Hexacyclohexylcyclohexane Synthesized

Hexacyclohexylcyclohexane Synthesized

Author: ChemistryViews.org

Polyphenylenes, i.e., compounds made from several phenyl rings, can have a variety of linear, branched, or even dendritic structures. Much less is known about related saturated structures made from cyclohexyl rings. There are a few studies on linear polycyclohexylene and branched “oligocyclohexyls”. However, larger oligocyclohexyls are rare, and 1,2,3,4-tetracyclohexylcyclohexane, i.e., a cyclohexane with four cyclohexyl substituents, had been the largest example reported so far.
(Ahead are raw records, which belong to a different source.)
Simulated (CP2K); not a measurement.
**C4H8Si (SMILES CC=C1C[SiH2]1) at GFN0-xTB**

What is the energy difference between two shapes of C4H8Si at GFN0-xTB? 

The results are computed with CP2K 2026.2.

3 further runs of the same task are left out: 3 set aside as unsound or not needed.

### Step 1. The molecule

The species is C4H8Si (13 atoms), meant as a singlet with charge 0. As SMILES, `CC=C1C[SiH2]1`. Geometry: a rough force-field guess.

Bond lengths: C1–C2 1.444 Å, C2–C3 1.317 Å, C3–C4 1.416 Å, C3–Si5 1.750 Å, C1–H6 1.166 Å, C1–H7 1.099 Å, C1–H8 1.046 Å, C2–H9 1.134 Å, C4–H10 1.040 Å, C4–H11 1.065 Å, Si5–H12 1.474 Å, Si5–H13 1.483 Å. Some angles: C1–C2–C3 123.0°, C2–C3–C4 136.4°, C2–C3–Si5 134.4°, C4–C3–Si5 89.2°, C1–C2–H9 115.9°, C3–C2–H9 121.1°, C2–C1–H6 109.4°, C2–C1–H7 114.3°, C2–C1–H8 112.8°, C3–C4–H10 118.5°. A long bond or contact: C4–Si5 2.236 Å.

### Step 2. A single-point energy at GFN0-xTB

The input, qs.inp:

Zijie Qiu, Akimitsu Narita, Klaus Müllen, Max Planck Institute for Polymer Research, Mainz, Germany, and colleagues have investigated the hydrogenation of hexaphenylbenzene (HPB) and obtained the partially hydrogenated hexacyclohexylbenzene (HCB), as well as fully hydrogenated 1,2,3,4,5,6-hexacyclohexylcyclohexane (HCC, pictured). The hydrogenation of HPB was carried out with a commercially available Pd/C catalyst in an autoclave at 150 °C and 250 bar. Mass spectrometry and high-performance liquid chromatography (HPLC) were used to monitor the reaction.

The crude product contained several compounds with different degrees of hydrogenation. Due to their similar structures, separation using silica-gel chromatography or large-scale recrystallization proved impossible. However, the team was able to grow two differently shaped types of crystals via a slow vapor diffusion of methanol into a chloroform solution of the crude product. The crystals were sorted and separated by hand. X-ray crystallography showed that these two types of crystals were composed of HCB and HCC, respectively.

According to the researchers, the work could serve as a model study for preparations of other fully saturated polyphenylene counterparts. However, this would require catalyst systems with higher hydrogenation efficiency.